​With Regard for Raw Puer

“Hey Josh, I saw your video on Puer tea cakes. That stuff looks interesting! Does it taste good?”



So what is it about this category of tea, that has me sipping it almost every single day? I can drink any tea I want, but often, I reach for puer.

Puer tea is not for everyone. Whether cooked or raw, sheng or shou, you might just not be a fan of puer… or maybe you are the kind of person who likes one or the other, maybe you are a strictly raw puer drinker. On the other hand, maybe you are strictly a devotee to the cooked. I am lucky because I’m like the folks at Bob’s Country Bunker in the movie The Blues Brothers. I like both kinds… country and western.

What do these amazing teas taste like? Well it depends who you ask. Cooked is often as dark as coffee, but the flavor is much different. The flavors tend to be very earthy. They taste similar to the smell of the rich loamy forest floor of the Pacific Northwest. Sometimes fungal, smooth, rich, and stimulating. Sometimes cooked puers will have a leathery or fishy flavor and aroma. I can deal with the leathery (as long as it is not too much) more than the fishy. I believe that these “off” flavors are a result of not curing properly after the cooking process. I tend to get really into cooked puer in the Winter.

Raw, on the other hand, gets darker as it gets older, depending on the storage conditions. Generally, a thirty year old raw will be as dark as a young cooked. In the beginning, when they are young, the finish of these teas tend to have a high astringency and are more bitter than sweet. As time goes on, the flavor and the finish of these teas mellow to a very earthy, fungal, and smooth flavor. Aged raw tend to be pretty spendy. With raw, I tend to focus on teas that are 10 to 20 years old and preferably Taiwan (or similar climate) stored. At this age, the tea has developed nicely and it is still in the affordable range. As of this year, I drink raw puer year round. I’ve been drinking puer since 2004, and this is the first year I can say that. When I was first getting into it, I would usually really focus on it in the heat of the summer. Raw puer is cooling, more so than other teas. I seemed to have more tolerance for raw toward the end of August. Now I drink it almost every day, and I love the way it tastes. To me it tastes wild. Sometimes with hints of smoke, menthol, camphor, earth, hay, and wide open outdoor spaces.

Preference evolves over time. A friend of mine developed a taste for puer from a relatively young age. When he went to visit an elder tea master who had just completed a book on puer, the master, while signing my friend's copy, remarked, “If you drink puer now, what will you drink when you are older?”
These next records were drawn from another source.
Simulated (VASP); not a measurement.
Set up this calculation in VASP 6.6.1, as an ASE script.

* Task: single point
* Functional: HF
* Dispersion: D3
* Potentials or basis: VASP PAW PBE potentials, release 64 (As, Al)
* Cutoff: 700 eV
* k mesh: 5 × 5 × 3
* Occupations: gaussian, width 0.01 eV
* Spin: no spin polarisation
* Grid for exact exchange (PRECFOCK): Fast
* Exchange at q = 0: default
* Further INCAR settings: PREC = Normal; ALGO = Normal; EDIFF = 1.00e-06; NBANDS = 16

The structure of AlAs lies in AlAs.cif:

Takeaway: the flavors in puer, especially raw puer, are strong. Raw puer might not be enjoyable to a person who has a preference for flavors that are balanced and smooth. There is, admittedly, something unpleasant about this category of tea, but if you grow to like it… watch out, you are likely to become obsessed. I've noticed a correlation: people that like scotch often like raw puer. Whatever your preference, there is no right or wrong. I would just encourage you to periodically try new teas. In the category of puer, there are so many to try. It can be overwhelming. The good news is that there is no need to rush. Take your time. Like a good aged puer, there is no rushing the process. Cheers!